What! you say. What! That's bonkers isn't it? Surely everyone knows those people are as corrupt as hell. Won't the money just go walkabout, or at best, get flushed straight down the toilet?

The answer is that the wide-eyed fools at DFID have no idea. But the PAC reports:

"DFID has not estimated how much funding through developing governments is wasted or used for corrupt purposes, but the estimates of others are worrying. For example, in Tanzania and Uganda other bodies have estimated that 20% of procurement expenditure is lost through corruption. In 2006–07, DFID provided £90 million and £40 million respectively in budget support funding in these countries. More recently, an external audit of the Bank of Tanzania showed that US$100 million had been misused, and in February 2008, Tanzania’s prime minister and entire cabinet resigned after being implicated in corruption over an electricity contract."

It's a complete and utter shambles. DFID is doling out hundreds of millions of our money on this scheme every year, and yet:

  • It has not established the effectiveness of budget support relative to other types of aid, or been able to conclude whether, as currently implemented, it represents value for money.
  • Its budget support objectives and monitoring have significant weaknesses.
  • It rarely attempts to quantify the impact of weaknesses in systems for risks to DFID’s funds.
  • It provides budget support expenditure in countries where expenditure and output data are so weak that it cannot monitor progress effectively.
  • It claims that budget support allows it to shape national policy but at other times claims that using leverage rarely works.
  • The financial risks of putting UK funds through weak national systems are often high.

Of course, DFID makes all kinds of wild arm-waving claims, but like so much of the aid industry, it's wholly unable to substantiate them. Most are pure untestable assertion, although the PAC has at least had a go.

For example, DFID asserts its budget support has increased the supply of public services, like primary school enrolments, to the poor in recipient countries. But as the PAC points out:

"...such improvements cannot be attributed solely to budget support, but also reflect the efforts of the governments of the developing countries, other donor projects and prevailing economic conditions and growth rates. Many countries receiving budget support have increased their primary enrolment rates significantly, but so have some countries which have had no budget support. In addition, the modest increase in Ghana’s enrolment rates and the decrease in the rate in Vietnam [both recipients] show that the pattern of benefits from budget support is by no means simple."

"By no means simple", which translates as "there's no relationship whatsoever". No wonder other countries spend so much less on budget support - as a proportion of our bilateral aid programme, we do more than three times any other donor.

And what about that tricky growth issue? As we've noted before, there seems to be virtually no credible evidence that development aid has boosted sustainable economic growth in recipient countries at all. Those countries like India and China that have lifted off, have done so largely through dint of their own efforts, especially in the field of economic reform.

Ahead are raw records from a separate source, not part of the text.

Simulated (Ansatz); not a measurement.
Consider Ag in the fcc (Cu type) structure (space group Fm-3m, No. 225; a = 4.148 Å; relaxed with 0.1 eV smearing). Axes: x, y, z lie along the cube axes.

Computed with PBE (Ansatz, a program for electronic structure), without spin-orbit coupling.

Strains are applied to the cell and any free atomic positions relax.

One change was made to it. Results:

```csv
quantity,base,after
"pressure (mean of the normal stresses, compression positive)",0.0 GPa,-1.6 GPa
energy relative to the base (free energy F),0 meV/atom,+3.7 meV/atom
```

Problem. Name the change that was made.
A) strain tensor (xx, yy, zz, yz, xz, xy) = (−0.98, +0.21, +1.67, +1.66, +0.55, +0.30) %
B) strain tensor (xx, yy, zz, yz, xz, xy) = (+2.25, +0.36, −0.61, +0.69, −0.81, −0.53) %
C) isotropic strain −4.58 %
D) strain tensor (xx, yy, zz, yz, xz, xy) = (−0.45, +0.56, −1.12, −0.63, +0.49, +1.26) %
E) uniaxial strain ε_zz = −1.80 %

So has budget support helped growth? Here's a chart the NAO put together in their report on this:

When they say "no simple correlation", they mean there's absolutely no correlation of any discernable kind (apart from that they're perfectly all right).

The PAC puts it this way:

"DFID believes that budget support can assist the developing country economy to maximise the potential for growth, for example, by promoting good macroeconomic management and encouraging increased productivity. In Malawi, however, an independent evaluation found that the government had a poor grip of the macro-economic situation and that budget support actually worsened both macroeconomic performance and the steady flow of aid funds. Although budget support has been provided by DFID for ten years in some countries, direct links between the support, economic growth and poverty reduction are hard to detect. Many studies on links between growth and aid in general have been inconclusive or contested."

They could have been speaking for the entire development aid programme. DFID may believe, but there is no hard evidence all those billions have boosted sustainable growth one iota.

Although there is plenty of evidence they've boosted certain Swiss bank accounts quite considerably.

PS Further to our posts on the nonsense of UK aid to India, BOM correspondent Joan W draws our attention to an announcement from investment quango CDC that it's going to punt £126m of our money into Indian infrastructure and real estate. CDC says “The kind of interest we’re seeing in this market shows that people recognise this is an asset class that is under-capitalised and underdeveloped.” We say we don't care how under-capitalised it is, we don't want the government spivving our hard-earned taxes around a bunch of dodgy Indian property funds. If people want to do that, let them use their own money.